Roger Waters is at it again. This time, the Pink Floyd founder posted an open letter on Friday to Neil Young, urging the musician to cancel his show next week at Yarkon Park in Tel Aviv.
"Dear Neil Young, There are rumors flying about that you are considering doing shows in Tel Aviv this year," Waters started his letter, titled "Enough is Enough."
"Neil Young! You are one of my biggest heroes ... your songs have always been redolent of love and humanity and compassion for your fellow man and woman. I find it hard to believe that you would turn your back on the indigenous people of Palestine. That you would lend support to, and encourage and legitimize, with your presence, a colonial apartheid regime, largely settled from Europe, that seeks to confine the native people of the land, either in exile or in second class status in reservations and ghettos. Please, brother, tell me it ain’t so."
Waters also reminds Young of past instances in which he refused to perform in South Africa, in protest of the Apartheid regime.
"The late, great, Nelson Mandela lives on in us, we cannot let him down," Waters wrote, quoting Mandela: "We know too well that our freedom is incomplete without the freedom of the Palestinians."
Waters goes on to ask Young to refuse to perform in Israel, and explained that "Unfortunately the opposition lobby has a lot of muscle too. They spend millions on their 'Hasbara' (If like me you have no Hebrew) 'Explaining' or to you and me 'Propaganda'. The propaganda machine is well oiled and ruthless."
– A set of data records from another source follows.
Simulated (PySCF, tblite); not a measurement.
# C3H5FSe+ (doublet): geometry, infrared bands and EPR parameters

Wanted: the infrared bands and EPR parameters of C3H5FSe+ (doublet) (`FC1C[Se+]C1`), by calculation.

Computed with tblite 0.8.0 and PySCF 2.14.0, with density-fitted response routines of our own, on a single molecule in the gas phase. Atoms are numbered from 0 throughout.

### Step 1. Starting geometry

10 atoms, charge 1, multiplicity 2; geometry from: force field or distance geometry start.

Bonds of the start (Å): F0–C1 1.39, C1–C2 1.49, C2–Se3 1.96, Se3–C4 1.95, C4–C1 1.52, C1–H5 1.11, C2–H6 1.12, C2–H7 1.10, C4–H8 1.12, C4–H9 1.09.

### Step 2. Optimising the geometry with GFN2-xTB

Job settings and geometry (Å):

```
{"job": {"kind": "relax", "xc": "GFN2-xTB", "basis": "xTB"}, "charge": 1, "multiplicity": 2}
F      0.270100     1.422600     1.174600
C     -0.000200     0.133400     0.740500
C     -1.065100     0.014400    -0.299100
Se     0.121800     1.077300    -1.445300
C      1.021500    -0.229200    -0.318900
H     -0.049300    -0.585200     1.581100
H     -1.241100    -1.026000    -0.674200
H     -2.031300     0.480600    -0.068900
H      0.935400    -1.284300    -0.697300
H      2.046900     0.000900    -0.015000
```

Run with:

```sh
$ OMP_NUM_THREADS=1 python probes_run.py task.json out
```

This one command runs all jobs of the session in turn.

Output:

Before concluding his letter, Waters provides facts and numbers from an unstated source about the victims of the conflict, adding: "If you are in doubt about any of this, I will go with you to Palestine, and Israel, if they’ll let me in, you will see what I have seen, and then let us figure out the right thing to do."
Young has yet to respond to Waters' letter.
Waters has been a vocal opponent of Israel in recent years, often encouraging American artists and musicians not to visit Israel. Among other things, he wrote a letter calling musicians considering performing in Israel to avoid doing so, had a flying pig with a star of David in his concerts, and commented against Israeli policy in the territories.
In December, Waters compared Israel and Nazi Germany, and earlier this year he slammed actress Scarlett Johansson's decision to act as a presentor for Israeli company SodaStream. He also called on the Rolling Stones to cancel their show in Israel, but those came anyway.
Waters himself performed in Israel in 2006, before joining the BDS movement.